Gary Owen’s strong adaptation of this Chekhov classic, combined with a superb cast contribute to a powerful and relevant production.
Transposing the action from turn of the century Russia to Pembrokeshire in the 1982, the Sherman Theatre continues its successful partnership between writer Gary Owen and director Rachel O’Riordan, which has already created the award winning Iphigenia in Splott and this years Killology. Chekhov’s original was set at a time of huge social upheaval among the rumblings of the Russian Revolution, and Owen has cleverly updated this to the United Kingdom in the 1980’s under Thatcher – another time of huge social change. Rather than portraying the social upheaval between the emancipated peasants and the aristocracy, this adaptation shows the conflict between the old upper class, and the Thatcherite aspiring working class – the conflict between new and old money, and the power struggles between them.
This is most clearly demonstrated in this bold adaptation by the tension between aging matriarch Rainey (Denise Black) and working class Lewis (Matthew Bulgo). As the owner of a country estate which is in a dire financial situation, Rainey is reluctant to part with her property and its orchards (in this play changed to apple orchards) despite the fact it would save their family’s fortunes. This is partly down to an ingrained snobbery; the family have a servant (the hilarious Dotty – Alexandria Riley) and seem incapable of doing anything for themselves, and partly down to Rainey’s belief that Lewis only wants to help for his own nefarious reasons. This conflict is explored superbly, and the tension between the scene stealing Black and the excellent Bulgo is fantastic. Indeed, the cast as a whole is superb, from the bumbling but affectionate Uncle Gabriel (Simon Armstrong) who is convinced that “something will come up” to the rebellious Anya (Morfydd Clark), this strong ensemble cast really makes Owen’s script sparkle.
In transposing the action to the 80’s, Owen manages to update the social dynamics and include themes that are still relevant today. Lewis’ belief that Thatcher’s Right-to-Buy scheme would actually cause house prices to fall as demand drove supply is painfully ironic in 2017, as we see the effects of chronic under-investment in housing stock reflected in their ever inflating price tags. However not all changes are quite as successful as this. The inclusion of the beginning of the Falklands conflict feels shoehorned in to the piece, and doesn’t contribute to the overall narrative. This is a problem which the production suffers from throughout. While Owen’s script is funny, moving and full of his unique style of imagery, it is also bloated and overly long. The second half in particular suffers from an excess of backstory for some characters, which does little to advance the story line in any meaningful way.

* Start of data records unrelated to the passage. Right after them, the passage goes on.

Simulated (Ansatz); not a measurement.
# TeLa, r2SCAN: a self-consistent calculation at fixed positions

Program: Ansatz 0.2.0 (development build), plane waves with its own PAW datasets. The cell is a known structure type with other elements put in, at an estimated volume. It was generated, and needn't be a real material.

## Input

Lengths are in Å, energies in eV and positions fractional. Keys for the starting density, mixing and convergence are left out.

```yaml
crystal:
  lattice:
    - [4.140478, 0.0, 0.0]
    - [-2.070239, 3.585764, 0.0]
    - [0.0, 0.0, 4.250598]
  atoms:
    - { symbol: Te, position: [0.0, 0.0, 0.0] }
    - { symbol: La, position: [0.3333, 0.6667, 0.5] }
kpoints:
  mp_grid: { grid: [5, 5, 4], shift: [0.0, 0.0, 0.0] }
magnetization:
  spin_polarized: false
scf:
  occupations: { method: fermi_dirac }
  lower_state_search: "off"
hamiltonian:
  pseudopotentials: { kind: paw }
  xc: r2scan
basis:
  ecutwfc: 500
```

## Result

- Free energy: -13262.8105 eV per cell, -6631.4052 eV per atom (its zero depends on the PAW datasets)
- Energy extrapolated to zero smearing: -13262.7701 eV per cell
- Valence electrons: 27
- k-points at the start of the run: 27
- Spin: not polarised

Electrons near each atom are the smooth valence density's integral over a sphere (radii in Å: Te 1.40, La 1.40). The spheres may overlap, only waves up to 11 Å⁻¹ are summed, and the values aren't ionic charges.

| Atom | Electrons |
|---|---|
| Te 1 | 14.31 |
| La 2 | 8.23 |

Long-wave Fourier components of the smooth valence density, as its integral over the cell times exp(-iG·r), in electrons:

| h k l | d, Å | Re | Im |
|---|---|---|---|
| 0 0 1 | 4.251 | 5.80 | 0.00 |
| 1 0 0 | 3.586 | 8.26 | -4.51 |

The play also explores in depth the conflict between individualism and socialism – between the free market and the welfare state. While both from working class stock, Lewis and Ceri (Richard Mylan) have two very different approaches to this, and this is an excellent representation of the polarizing effect of Thatcherite policies. As a self described revolutionary-socialist Ceri believes that capitalism is heading towards inevitable collapse and that after the revolution things should be redistributed according to need not wealth. Lewis on the other hand is a self made man, pulling himself up from nothing to be the owner of a construction company. There is a painful irony in seeing the hope and passion in Ceri’s belief that capitalism will give way to a fairer system, when the reality is that the 30 years since have seen a doubling down of free market economics first made mainstream in the UK by the Iron Lady herself.
The staging of the piece is simple but effective; a simple square set with basic furniture to represent the manor house, and the lighting and sound design compliments this well. Bright blues and yellows evoke seasons and times of day, while sound is used to create a sense of place – waves crashing, or birds singing. Overall the directorial decisions are sound, however the inclusion of the ghost of Rainey’s dead son at the end seems unnecessary. It has been made clear throughout the production that the family, and Rainey in particular, are still haunted by their loss both through a superbly acted monologue and through the clever use of a toy train. These minor gripes aside, this is a production which uses Chekhhov’s seminal play as a basis for a funny, poignant and relevant re-imagining with a superb cast and witty script.